Site Reliability Engineer
Additional responsibilities will include but are not limited to;
- Cloud Infrastructure Management: Writing pull requests (PRs) to make changes that improve and optimize our AWS+Terraform+Kubernetes setup, centring around ensuring its high availability, scalability, and resilience.
- Security & Compliance: Implementing security measures, auditing the cloud environment, and ensuring adherence to compliance standards.
- Tool Development: Expanding our internal tool base, focusing on Infrastructure as a Code and configuration management improvements.
- Issue Resolution: Collaborating with teams to identify and resolve infrastructure-related issues swiftly, minimizing any impact on product performance.
- Cloud Strategy Advocacy: Championing cloud strategies that align with and advance our business objectives, especially during pitch cycles and other planning meetings.
- Knowledge Sharing: Connecting with Cloud Engineers, Site Reliability Engineers, and application engineers, documenting key decisions where possible and making sure critical knowledge isn't siloed in a single spot in the organization.
What you can expect your first 12 months will look like;
- Infrastructure Knowledge: Within six months, acquire expert understanding of and submit an approved peer-reviewed pull request (APRPR) for each of the following technologies: Terraform, Flux, Kustomize, and Argo.
- Stability Improvements: In the first 6-9 months, deliver a POC for a technology improvement centred around improving or maintaining uptime, reducing the reliance on single points of failure, or reducing the Time to Recovery after an incident.

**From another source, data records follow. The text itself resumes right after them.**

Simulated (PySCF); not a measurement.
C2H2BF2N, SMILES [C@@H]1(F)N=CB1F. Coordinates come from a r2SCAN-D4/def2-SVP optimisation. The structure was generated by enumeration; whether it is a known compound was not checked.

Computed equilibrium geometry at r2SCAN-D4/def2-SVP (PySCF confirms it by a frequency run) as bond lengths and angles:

- Signal and Metrics Improvement: Within six months, contribute to at least one cycle of signal and metrics improvement and show that the overall number of alerts decreased in the following cycle and/or a requested metric or set of metrics has been made available for use.
- Security and Compliance: In the first 12 months, contribute to at least one of the following: AWS Product and Architecture Review, SOC 2 compliance review, Disaster Recovery (DR) plan review and drill, Security Penetration Test (Pen Test) review and remediation.
Little bit about you;
- Cloud Infrastructure Management: Proficiency in managing cloud infrastructures, especially AWS, along with associated tools like Terraform and Kubernetes, ensuring high availability, scalability, and resilience.
- Experience with Infrastructure as Code (IaC): Hands-on experience with IaC tools and techniques, including configuration management and cloud provisioning.
- Software Development: Basic programming skills in at least one language, such as Python, for tool development and automation tasks.
- Security Best Practices: Knowledge of security protocols and compliance requirements specific to cloud environments, with experience in implementing security measures.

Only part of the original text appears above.